They say that hell hath no fury like a woman scorned, and that goes double when you're turning down a girl who's hitting on you! For most women, plucking up the courage to turn the tables and hit on a guy takes a special kind of effort, and turning a woman down is bound to leave her feeling embarrassed, pissed off or both. But often the attraction isn't mutual, or taking her up on the offer simply isn't appropriate. So what's a guy to do? Fortunately there are simple ways of containing the fallout, allowing you to walk away without looking like a jerk.
When dealing with a friend of a friend: No doubt your buddy thought you two would be great together, so give them a call and tell them that whilst the date was fun, the girl just isn't your type. The middleman will handle things from there and be sure to let your date down easy. Things get a bit more complicated though if she makes the outreach herself and asks for another date. If that's the case, give her a call and tell her a white lie like 'I'm really flattered, but I'm afraid I'm interested in someone else right now.' Calling is far classier than texting or, God forbid, not replying at all, and helps to take the sting out of the rejection.

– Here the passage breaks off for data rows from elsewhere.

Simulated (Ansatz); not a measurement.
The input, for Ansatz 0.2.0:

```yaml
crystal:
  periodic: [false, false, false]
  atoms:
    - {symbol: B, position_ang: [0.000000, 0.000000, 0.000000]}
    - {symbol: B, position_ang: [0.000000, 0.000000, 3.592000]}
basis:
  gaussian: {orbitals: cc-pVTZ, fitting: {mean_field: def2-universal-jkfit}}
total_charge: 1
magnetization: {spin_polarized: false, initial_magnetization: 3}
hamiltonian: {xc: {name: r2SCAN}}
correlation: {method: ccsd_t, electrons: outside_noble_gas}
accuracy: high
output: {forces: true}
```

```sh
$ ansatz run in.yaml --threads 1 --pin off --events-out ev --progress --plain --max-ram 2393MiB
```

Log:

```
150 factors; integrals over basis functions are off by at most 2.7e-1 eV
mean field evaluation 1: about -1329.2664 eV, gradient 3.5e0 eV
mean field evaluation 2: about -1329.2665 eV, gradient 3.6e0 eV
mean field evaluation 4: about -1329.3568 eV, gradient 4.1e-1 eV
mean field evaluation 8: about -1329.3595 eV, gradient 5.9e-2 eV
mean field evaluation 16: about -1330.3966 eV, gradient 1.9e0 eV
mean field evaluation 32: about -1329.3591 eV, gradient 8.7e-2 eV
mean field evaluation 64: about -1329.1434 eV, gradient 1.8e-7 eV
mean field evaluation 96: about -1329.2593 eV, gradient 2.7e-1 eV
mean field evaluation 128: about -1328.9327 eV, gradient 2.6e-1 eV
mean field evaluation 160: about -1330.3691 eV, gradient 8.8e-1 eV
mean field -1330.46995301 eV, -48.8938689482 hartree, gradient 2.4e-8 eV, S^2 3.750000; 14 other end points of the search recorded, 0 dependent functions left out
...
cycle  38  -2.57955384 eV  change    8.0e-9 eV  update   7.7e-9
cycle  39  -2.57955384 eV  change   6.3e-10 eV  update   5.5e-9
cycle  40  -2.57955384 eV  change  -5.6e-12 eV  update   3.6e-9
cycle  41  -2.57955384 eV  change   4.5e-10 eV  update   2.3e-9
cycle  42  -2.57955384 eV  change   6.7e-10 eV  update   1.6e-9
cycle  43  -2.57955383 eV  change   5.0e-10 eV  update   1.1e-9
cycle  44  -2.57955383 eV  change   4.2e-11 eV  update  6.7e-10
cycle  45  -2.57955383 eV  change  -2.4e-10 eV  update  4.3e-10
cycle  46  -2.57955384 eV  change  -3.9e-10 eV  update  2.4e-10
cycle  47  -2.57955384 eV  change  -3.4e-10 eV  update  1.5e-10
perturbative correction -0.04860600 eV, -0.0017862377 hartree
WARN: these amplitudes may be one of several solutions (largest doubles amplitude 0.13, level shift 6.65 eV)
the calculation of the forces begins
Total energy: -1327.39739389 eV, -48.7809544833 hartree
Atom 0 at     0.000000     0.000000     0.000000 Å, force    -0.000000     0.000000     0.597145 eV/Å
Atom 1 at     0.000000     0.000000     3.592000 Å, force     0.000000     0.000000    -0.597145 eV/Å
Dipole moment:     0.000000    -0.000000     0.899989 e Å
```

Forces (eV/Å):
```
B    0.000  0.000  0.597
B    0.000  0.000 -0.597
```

How to turn down a close friend: This one can get seriously awkward. Normally doing things in person is the right way to go, but in this case a well worded email is a better option. Turning down a close friend entails all kinds of tricky emotions but it's not something one can just walk away from either. Discuss the problem in person and you risk saying too much and giving them false hope, which can make your relationship irreparably awkward. Rather write an email letting her know how bad it feels to turn her down and be sure to give a reason as to why you don't think it would work out. Never put the blame on her. If you're struggling to think of an excuse fall back on the 'I don't trust myself not to ruin our friendship' routine, which, if you're good friends, is probably the truth. Email might seem impersonal, but it allows you to be clear and gives you both the space to calm down without things getting too dramatic.
Rejecting a co worker: Another tricky one, as you'll have to see her Monday to Friday, nine to five, and you really don't want awkwardness hanging over your head. So when you get that suggestive text message or sugar coated email, play it cool. Ask her to come with you on a coffee run during a work break, and bring up the topic then. A coffee run is a good idea as it feels less like a date, and takes the discussion out of the workplace in case things turn ugly. Tell her something like 'Hey, I wanted you to know that I've been thinking about that message you sent me, but it's probably a bad idea to date a co worker.' Letting her know you've thought about dating will flatter her without leading her on, taking the sting out of the rejection. Plus, if you time the conversation right, you'll both have to get back to the job shortly after, which gives you both an escape from any awkwardness.